Closing the gap – How SA benefits from lower US inflation

South Africa has benefited from the recent fall in bond yields that followed lower US inflation.

 

Last week South Africans benefitted from a powerful demonstration of our integration into global capital markets. On Tuesday, the yield-to-maturity on the key 10-year US Treasury fell from 4.63% to 4.44%. By the end of the day, the 10-year RSA bond yield had declined by a similar number of basis points, from 11.66% to 11.45%. The yield on a dollar-denominated, five-year RSA bond fell from 7.52% to 7.19%, leaving the yield spread with the US Treasury, an objective measure of SA sovereign risk, slightly compressed at 2.76%. The US dollar weakened across the board. And with higher bond values the share markets almost everywhere responded agreeably for investors and pension plans. The JSE gained nearly 2% on the Tuesday (5% in US dollars) and again by a further near 2% on the Wednesday.

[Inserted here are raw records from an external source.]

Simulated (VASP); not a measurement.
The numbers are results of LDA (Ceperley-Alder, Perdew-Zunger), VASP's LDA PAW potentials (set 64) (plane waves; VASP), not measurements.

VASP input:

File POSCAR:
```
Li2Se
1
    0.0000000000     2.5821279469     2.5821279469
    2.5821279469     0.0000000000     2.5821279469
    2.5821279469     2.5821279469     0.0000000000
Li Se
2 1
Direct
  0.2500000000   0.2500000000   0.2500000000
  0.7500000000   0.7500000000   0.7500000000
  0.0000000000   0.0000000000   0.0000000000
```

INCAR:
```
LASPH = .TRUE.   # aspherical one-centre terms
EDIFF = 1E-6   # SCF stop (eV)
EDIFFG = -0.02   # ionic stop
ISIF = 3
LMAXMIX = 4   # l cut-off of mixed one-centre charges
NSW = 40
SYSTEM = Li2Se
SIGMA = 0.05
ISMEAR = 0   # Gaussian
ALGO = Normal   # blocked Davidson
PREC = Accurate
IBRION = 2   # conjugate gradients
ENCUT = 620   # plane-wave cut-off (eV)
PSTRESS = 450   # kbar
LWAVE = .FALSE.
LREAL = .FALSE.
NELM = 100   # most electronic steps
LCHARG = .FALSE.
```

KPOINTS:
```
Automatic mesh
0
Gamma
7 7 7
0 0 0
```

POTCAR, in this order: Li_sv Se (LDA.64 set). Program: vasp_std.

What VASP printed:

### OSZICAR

All of this on the news that inflation in the US had fallen by a little more than had been expected. The chances of further increases in short-term interest rates therefore fell away, as they have in South Africa. And long rates moved in sympathy. Should the US economy slow down sharply, as slowing retail spending suggested they would in a print released on Thursday, declines in US short rates will follow in short order, adding to US dollar weakness and rand strength. Or at least as investors, if not yet the Fed, thinks.

US Inflation: annual, quarterly and monthly

US Inflation: annual, quarterly and monthly

Source: Federal Reserve Bank of St Louis and Investec Wealth & Investment, 16 November 2023

Some may say this is much ado about relatively little – a mere blip in the inflation data. If you could predict nominal US GDP and interest rates over the next 10 years, you would be able to predict share and bond values with a high degree of accuracy.

Perhaps the most intriguing feature of recent trends in US GDP has been the growing share of corporate profits after taxes in GDP. The ratio of these profits to GDP has nearly doubled since the early 1990s. A profit ratio that investors must hope managers, with the aid of R&D, in which they invest so heavily, can defend to add to share values.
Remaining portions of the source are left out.